The
battle to attract the top talent is on, with big corporations offering ever
bigger carrots to attract those candidates with a certain something extra to
offer. But finding the elite few who have the X factor is no easy task. This
report, including exclusive new research, asks what is talent, how do you
identify it and can it be measured? Sally O’Reilly investigates
Talent is a modern obsession. TV shows such as Pop Idol put the emphasis on
the search for a mystery ‘X’ factor that will enable ordinary mortals to turn
into manufactured pop gods.
In business, the war for talent is on, with firms seeking the elite few who
can help them beat the competition. But is this the best way to foster high
performance levels? And what does ‘talent’ actually mean? While it is obvious
UK firms are not looking for an ability to sing, dance and pose for the
cameras, it is not always clear what they are searching for.

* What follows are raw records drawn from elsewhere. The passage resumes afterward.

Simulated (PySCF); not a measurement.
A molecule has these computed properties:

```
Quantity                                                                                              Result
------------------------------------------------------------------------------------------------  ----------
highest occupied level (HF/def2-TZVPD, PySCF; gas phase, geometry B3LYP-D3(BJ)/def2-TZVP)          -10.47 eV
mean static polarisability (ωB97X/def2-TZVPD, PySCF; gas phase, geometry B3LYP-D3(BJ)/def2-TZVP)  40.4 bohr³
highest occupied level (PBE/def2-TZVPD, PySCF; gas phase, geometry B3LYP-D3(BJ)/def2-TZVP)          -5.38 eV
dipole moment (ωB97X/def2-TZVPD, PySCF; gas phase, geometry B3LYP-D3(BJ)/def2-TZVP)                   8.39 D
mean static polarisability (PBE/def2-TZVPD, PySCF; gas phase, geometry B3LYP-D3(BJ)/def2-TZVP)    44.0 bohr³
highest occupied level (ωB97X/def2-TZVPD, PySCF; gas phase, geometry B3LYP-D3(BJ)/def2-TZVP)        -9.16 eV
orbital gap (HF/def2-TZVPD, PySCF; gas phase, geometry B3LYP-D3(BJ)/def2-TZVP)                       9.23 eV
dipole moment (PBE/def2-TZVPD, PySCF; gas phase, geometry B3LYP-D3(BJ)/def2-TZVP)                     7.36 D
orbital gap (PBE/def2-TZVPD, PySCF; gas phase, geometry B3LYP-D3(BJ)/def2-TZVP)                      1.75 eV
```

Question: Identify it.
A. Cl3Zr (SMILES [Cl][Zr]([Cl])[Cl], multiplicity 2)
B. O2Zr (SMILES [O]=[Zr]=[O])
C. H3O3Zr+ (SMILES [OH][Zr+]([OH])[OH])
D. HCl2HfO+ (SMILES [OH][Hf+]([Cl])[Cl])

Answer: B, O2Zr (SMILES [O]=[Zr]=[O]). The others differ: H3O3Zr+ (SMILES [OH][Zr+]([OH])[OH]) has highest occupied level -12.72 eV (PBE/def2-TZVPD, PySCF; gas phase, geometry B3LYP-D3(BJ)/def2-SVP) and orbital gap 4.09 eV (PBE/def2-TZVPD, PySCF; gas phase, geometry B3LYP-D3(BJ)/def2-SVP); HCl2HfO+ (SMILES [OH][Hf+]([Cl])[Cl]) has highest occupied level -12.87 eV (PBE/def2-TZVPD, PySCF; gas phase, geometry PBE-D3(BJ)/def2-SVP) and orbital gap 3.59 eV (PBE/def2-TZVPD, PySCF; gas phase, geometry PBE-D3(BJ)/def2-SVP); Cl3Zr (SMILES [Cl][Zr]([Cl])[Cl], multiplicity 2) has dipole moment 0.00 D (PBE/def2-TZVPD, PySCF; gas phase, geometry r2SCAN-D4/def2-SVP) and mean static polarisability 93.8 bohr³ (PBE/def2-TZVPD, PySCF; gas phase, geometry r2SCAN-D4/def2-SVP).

According to talent research company Kenexa, which specialises in helping
companies hire and retain highly-talented staff, talent is the component of
someone’s ability that cannot be explained by training or experience. It is the
elusive X factor – part of an individual’s personality.
Ellen O’Mahoney, consultant psychologist at Kenexa, stresses that the required
X factor will vary depending on the employee’s role. There are jobs that have a
very clear personality profile – particularly those that involve dealing with
people. "In the case of sales people, managers and supervisors, you can
see how they function in the job," she says. "For instance, you
couldn’t be a high-potential salesperson if you weren’t competitive, nor a
brilliant manager if you never talked to your team."
Assessing such personality traits is not easy and organisations seem to lack
the conviction that they can identify talent among the ranks of their own
staff.
Traditionally, when searching for high-talent performers, internal staff at
junior levels have been overlooked. The ‘talent pool’ is still seen to be
bright young graduates destined for great things, MBA super-heroes, or star
performers with impressive CVs.
This is partly the result of a woolly attitude among employers. "Many
firms confuse talent with leadership," says Richard Finn, a director of
performance consultancy group Penna Change Consulting. "You have to look
at what your organisation needs, which depends on your core competencies.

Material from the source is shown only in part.